Berserker wrote:One of the most profound comments on immortality is quoted from Shadow of the Vampire:
"Dracula hasn't had servants in 400 years and then a man comes to his ancestral home, and he must convince him that he... that he is like the man. He has to feed him, when he himself hasn't eaten food in centuries. Can he even remember how to buy bread? How to select cheese and wine? And then he remembers the rest of it. How to prepare a meal, how to make a bed. He remembers his first glory, his armies, his retainers, and what he is reduced to. The loneliest part of the book comes... when the man accidentally sees Dracula setting his table."

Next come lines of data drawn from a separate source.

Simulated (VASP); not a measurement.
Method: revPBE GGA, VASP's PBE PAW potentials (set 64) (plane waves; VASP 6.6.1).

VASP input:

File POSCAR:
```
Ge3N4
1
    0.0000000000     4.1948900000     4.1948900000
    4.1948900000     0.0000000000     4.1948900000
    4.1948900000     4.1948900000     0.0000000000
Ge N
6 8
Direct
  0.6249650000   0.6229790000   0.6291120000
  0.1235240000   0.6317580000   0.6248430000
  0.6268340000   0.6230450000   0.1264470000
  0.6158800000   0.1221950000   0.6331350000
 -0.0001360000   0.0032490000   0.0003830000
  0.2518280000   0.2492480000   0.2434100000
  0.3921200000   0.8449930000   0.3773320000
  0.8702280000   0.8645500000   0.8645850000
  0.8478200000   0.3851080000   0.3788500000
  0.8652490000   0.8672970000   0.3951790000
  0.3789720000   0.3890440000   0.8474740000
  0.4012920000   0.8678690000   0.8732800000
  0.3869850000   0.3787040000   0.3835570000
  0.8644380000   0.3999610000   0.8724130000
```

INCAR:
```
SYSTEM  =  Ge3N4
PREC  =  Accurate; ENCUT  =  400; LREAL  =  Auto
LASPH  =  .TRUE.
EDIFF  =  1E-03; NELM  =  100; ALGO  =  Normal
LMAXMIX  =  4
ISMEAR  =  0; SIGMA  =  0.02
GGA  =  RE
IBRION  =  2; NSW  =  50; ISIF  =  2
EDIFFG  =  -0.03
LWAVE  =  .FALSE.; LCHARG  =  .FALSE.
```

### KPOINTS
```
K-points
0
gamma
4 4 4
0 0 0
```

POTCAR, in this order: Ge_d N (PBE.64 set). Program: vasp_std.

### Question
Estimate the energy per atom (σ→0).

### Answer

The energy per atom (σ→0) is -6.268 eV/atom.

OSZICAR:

I could see this as a dragon's loneliness. Not that he outlives everyone he loves, but that he outlives life itself, that he is too powerful for life itself.
Good point. Though if you think about it, a better question might have been "Do they still buy bread or select cheese and wine that way I used to?"
The most depressing and most frustrating thing I ever had to do in my entire life was coach my mother through the process of transitioning my mother off of an
IBM 5150 and onto my 2004 Toshiba laptop with Windows XP. Five years later, the only progress she's really shown is that she no longer asks me "one click or two" ten times a minute. She still gets frustrated by even the slightest glitches or problems, has
zero personal problem-solving skills (one time she complained to me that it wouldn't connect -- she forgot to turn the tower on, another time she said "this thing popped up" -- it was the right-click menu), and has an uncanny talent for screwing with my settings without noticing that she's doing it.
I can't imagine what it'd be like to coach somebody that had never seen
any kind of computer in their entire life before.